March’s international crime fiction contains almost no fast-paced thrillers—instead, we find literary noir, coolly choreographed action, and slow-burn psychological thrillers. Along with the usual suspects from France, South Korea, and Scandinavia, you’ll find two great Latin American noirs on here, each in conversation with political upheaval in recent history. Some of us are traveling these days, but even if you’re back to jetsetting, you still won’t find anything close to the tours of the underworld that crime fiction can offer. Sit back, put your feet up, and dream of other worlds…

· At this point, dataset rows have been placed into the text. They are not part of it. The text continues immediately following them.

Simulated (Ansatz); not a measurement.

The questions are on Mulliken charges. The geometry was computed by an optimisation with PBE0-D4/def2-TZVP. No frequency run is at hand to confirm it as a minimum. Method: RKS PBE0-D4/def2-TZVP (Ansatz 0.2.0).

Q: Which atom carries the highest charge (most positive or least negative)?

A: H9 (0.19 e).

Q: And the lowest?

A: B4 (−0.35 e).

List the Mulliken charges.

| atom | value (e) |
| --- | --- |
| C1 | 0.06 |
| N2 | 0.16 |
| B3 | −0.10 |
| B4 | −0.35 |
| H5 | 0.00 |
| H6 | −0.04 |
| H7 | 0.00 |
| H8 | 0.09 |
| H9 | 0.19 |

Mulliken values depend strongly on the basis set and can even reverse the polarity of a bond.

Maria Gainza, Portrait of an Unknown Lady
Translated from the Spanish by Thomas Bunstead
In this lavish tale of art and forgery, set in mid-century Buenos Aires, we follow an enigmatic art authenticator who specializes in copying mid-price works and passing them off as originals, and her bored prodigy, who works to solve the mystery of the authenticator’s life. Interspersed are tidbits about the forgery ring’s greatest muse, an aristocratic portrait painter who is easy to copy yet hard to decipher.
Camilla Sten, The Resting Place
Translated from the Swedish by Alexandra Fleming
Camilla Sten continues to blend Scandinavian noir with the folk horror of Midsommar in her latest, a perfect follow-up after last year’s delightfully creepy The Lost Village. In this tale of buried secrets and desperate measures, a young woman mourning the loss of the grandmother who raised her heads to a remote estate to claim her inheritance. Of course, she finds far more than a few dusty bottles of wine and pieces of antique furniture waiting for her…
Gu Byeong-Mo, The Old Woman With the Knife
Translated from the Korean by Chi-Young Kim
(Hanover Square Press)
A sixty-five-year-old female assassin, need I say more? Byeong-Mo’s novel follows Hornclaw, the aforementioned female assassin who finds herself on the cusp (or rather, the expectation) of retirement. But when an injury leads her to a doctor and his family, her own feelings and emotions come up to the surface, and with them, a new kind of stake. The Old Woman with the Knife, Byeong-Mo’s first novel to be translated into English from Korean, is sardonic and funny, as it probes at the expectations around aging women and their bodies. –Snigdha Koirala, Lit Hub Editorial Fellow
Rodrigo Blanco Calderón, The Night
Translated from the Spanish by Daniel Hahn and Noel Hernández González
(Seven Stories Press)
Rodrigo Blanco Calderón’s The Night is a kaleidoscopic, deeply-felt portrait of a country in crisis. Set in Caracas in the midst of a series of femicides and a deepening energy crisis causing erratic, wide-sweeping blackouts, the story’s perspective shifts between characters wrestling with the intensifying collapse of their country and a deepening sense of existential anxiety. –Dwyer Murphy, CrimeReads Editor-in-Chief
Silje Ulstein, Reptile Memoirs
Translated from the Swedish by Alison McCullough
This one grabs you from the get-go with its serpentine cameos and dissolute Scandinavians. Ulstein’s debut is a smash hit across Europe and well deserves all the comparisons it’s earning to Gillian Flynn’s work. Plus, snakes!!!
Mona Chollet, In Defense of Witches: The Legacy of the Witch Hunts and Why Women Are Still on Trial
Translated from the French by Sophie R. Lewis
(St. Martin’s Press)
This book looks so cool! And it’s not just cause of that perfect use of melodramatic purple on the cover. First of all, let’s just take a moment to celebrate the rarity of a work of nonfiction by a woman getting translated into English, because that doesn’t happen all that often. Plus, it’s about witches. And not only the history of witch burnings and what they meant for the persecution of difficult women, but how those same trends of ostracization and punishment are played out today. Ooh and there’s an intro from Carmen Maria Machado, which really clinches this one as a must-read.